A Colorado cemetery is forcing a family to remove an "inappropriate" headstone bearing images of upraised middle fingers.
The headstone has been in Evergreen Cemetery in Colorado Springs for five years, marking the final resting place of brothers Timothy and Ryan Geschke. The sisters of the interred, Heidi and Holly Geschke, were recently informed that the headstone designer was told to cover up images of raised middle fingers on the gravestone with black tape.
"This is a symbol of love and Geschke blood through and through," Holly Geschke told KOAA.
Now, the cemetery's manager is telling the family that the headstone must be removed.
According to the cemetery's rules, headstones cannot be profane or offensive to the general public. "No words or images may be engraved on a memorial that would be considered profane or offensive to the general public," the cemetery's current rules state.
Holly Geschke told The Independent that she was not asked to sign a contract when the tombstone was erected and was not told by anyone at that time that the design violated any of the cemetery’s rules.
She said the only instructions her family was given at the time were that the middle finger engravings could not be facing a nearby street.
When KOAA reporters asked the cemetery's manager, Cheryl Godbout, how many complaints she’d received, she said the number of complaints was "irrelevant, because once I was made aware of it, then I had to do something."
“It would not have been right of me to know about it, knowing it violates our rules and to ignore our rules," she said.

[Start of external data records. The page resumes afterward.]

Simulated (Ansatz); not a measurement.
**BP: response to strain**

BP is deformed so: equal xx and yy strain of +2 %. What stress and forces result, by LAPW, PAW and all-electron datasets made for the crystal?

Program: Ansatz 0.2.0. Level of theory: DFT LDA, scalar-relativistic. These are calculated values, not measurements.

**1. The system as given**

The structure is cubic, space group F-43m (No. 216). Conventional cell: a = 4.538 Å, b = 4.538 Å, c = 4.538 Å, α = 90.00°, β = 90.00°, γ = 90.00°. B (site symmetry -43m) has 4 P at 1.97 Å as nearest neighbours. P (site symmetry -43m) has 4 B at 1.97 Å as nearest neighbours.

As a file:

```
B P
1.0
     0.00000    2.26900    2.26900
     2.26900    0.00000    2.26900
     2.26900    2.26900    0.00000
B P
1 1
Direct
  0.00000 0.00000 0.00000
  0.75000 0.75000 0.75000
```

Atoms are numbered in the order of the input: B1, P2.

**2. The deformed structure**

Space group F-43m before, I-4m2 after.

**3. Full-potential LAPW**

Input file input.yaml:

The Geschke sisters do not agree that the images are offensive enough to warrant removal.
“This was created with so much love and respect and loyalty to our brothers,” Holly Geschke told KOAA. “This is speaking to the character of not who they were, but who we are as a family.”
The manager said the family does not need to remove the headstone themselves and that the cemetery will store the marker for the family.
The sisters told KOAA that they don't plan on removing or remaking the headstone to bring it into compliance with the cemetery's rules.
"They're in a resting place and now here we are being asked to disturb their resting place," Holly Greschke said. "It's mind-boggling,"
She said her family plans to fight the removal order, and if necessary, move her brothers out of the cemetery entirely.
“These are my brothers, I'm not going to let this go,” she told The Independent. “Whether this ends in our favor or not we're not backing down on this. We're making noise for the boys.”